On Fri, Nov 05, 2021 at 11:31:58AM +0100, Richard Biener wrote:
> On Fri, Nov 5, 2021 at 10:54 AM Jakub Jelinek <ja...@redhat.com> wrote:
> >
> > On Fri, Nov 05, 2021 at 10:42:05AM +0100, Richard Biener via Gcc-patches 
> > wrote:
> > > I had the impression we have support for PCH file relocation to deal with 
> > > ASLR
> > > at least on some platforms.
> >
> > Unfortunately we do not, e.g. if you build cc1/cc1plus as PIE on
> > x86_64-linux, PCH will stop working unless one always invokes it with
> > disabled ASLR through personality.
> >
> > I think this is related to function pointers and pointers to .rodata/.data
> > etc. variables in GC memory, we currently do not relocate that.
> >
> > What we perhaps could do is (at least assuming all the ELF PT_LOAD segments
> > are adjacent with a single load base for them - I think at least ia64
> > non-PIE binaries were violating this by having .text and .data PT_LOAD
> > segments many terrabytes appart with a whole in between not protected in any
> > way, but dunno if that is for PIEs too), perhaps try in a host
> > specific way remember the address range in which the function pointers and
> > .rodata/.data can exist, remember the extent start and end from PCH 
> > generation
> > and on PCH load query those addresses for the current compiler and relocate
> > everything in that extent by the load bias from the last run.
> > But, the assumption for this is that those function and data/rodata pointers
> > in GC memory are actually marked at least as pointers...
> 
> If any such pointers exist they must be marked GTY((skip)) since they do not
> point to GC memory...  So we'd need to invent special-handling for those.
> 
> > Do we e.g. have objects with virtual classes in GC memory and if so, do we
> > catch their virtual table pointers?
> 
> Who knows, but then I don't remember adding stuff that should end in a PCH.

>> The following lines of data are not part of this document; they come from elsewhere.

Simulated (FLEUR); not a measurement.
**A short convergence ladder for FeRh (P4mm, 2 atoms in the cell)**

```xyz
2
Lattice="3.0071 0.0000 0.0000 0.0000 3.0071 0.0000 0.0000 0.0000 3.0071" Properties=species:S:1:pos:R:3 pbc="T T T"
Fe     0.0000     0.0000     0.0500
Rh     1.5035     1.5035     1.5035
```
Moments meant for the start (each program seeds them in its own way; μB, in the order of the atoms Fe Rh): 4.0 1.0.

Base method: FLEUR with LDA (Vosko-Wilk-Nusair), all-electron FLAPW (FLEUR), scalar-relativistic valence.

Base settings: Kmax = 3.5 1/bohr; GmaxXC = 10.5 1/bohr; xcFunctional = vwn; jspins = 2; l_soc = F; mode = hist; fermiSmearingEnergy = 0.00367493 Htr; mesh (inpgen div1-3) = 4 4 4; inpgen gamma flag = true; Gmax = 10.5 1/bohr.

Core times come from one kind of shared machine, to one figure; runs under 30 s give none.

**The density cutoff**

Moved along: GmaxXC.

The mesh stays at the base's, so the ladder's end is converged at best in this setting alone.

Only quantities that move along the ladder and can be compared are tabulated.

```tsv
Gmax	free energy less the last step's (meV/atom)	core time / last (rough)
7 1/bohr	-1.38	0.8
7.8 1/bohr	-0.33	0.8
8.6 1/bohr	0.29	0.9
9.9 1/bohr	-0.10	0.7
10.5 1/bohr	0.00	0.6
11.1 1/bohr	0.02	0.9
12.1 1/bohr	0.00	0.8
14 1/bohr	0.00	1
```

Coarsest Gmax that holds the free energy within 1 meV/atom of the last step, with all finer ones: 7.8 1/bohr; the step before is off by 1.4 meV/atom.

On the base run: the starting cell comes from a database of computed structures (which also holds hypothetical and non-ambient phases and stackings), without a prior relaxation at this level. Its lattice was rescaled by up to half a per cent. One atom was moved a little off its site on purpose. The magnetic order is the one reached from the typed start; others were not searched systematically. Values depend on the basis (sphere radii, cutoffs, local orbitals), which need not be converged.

So, I've investigated a little bit.
Apparently all the relocation we currently do for PCH is done at PCH write
time, we choose some address range in the address space we think will be likely
mmappable each time successfully, relocate all pointers pointing to GC
memory to point in there and then write that to file, together with the
scalar GTY global vars values and GTY pointers in global vars.
On PCH load, we just try to mmap memory in the right range, fail PCH load if
unsuccessful, and read the GC memory into that range and update scalar and
pointer GTY global vars from what we've recorded.
Patch that made PCH load to fail for PIEs etc. was
https://gcc.gnu.org/legacy-ml/gcc-patches/2003-10/msg01994.html
If we wanted to relocate pointers to functions and .data/.rodata etc.,
ideally we'd create a relocation list of addresses that should be
incremented by the bias and quickly relocate those.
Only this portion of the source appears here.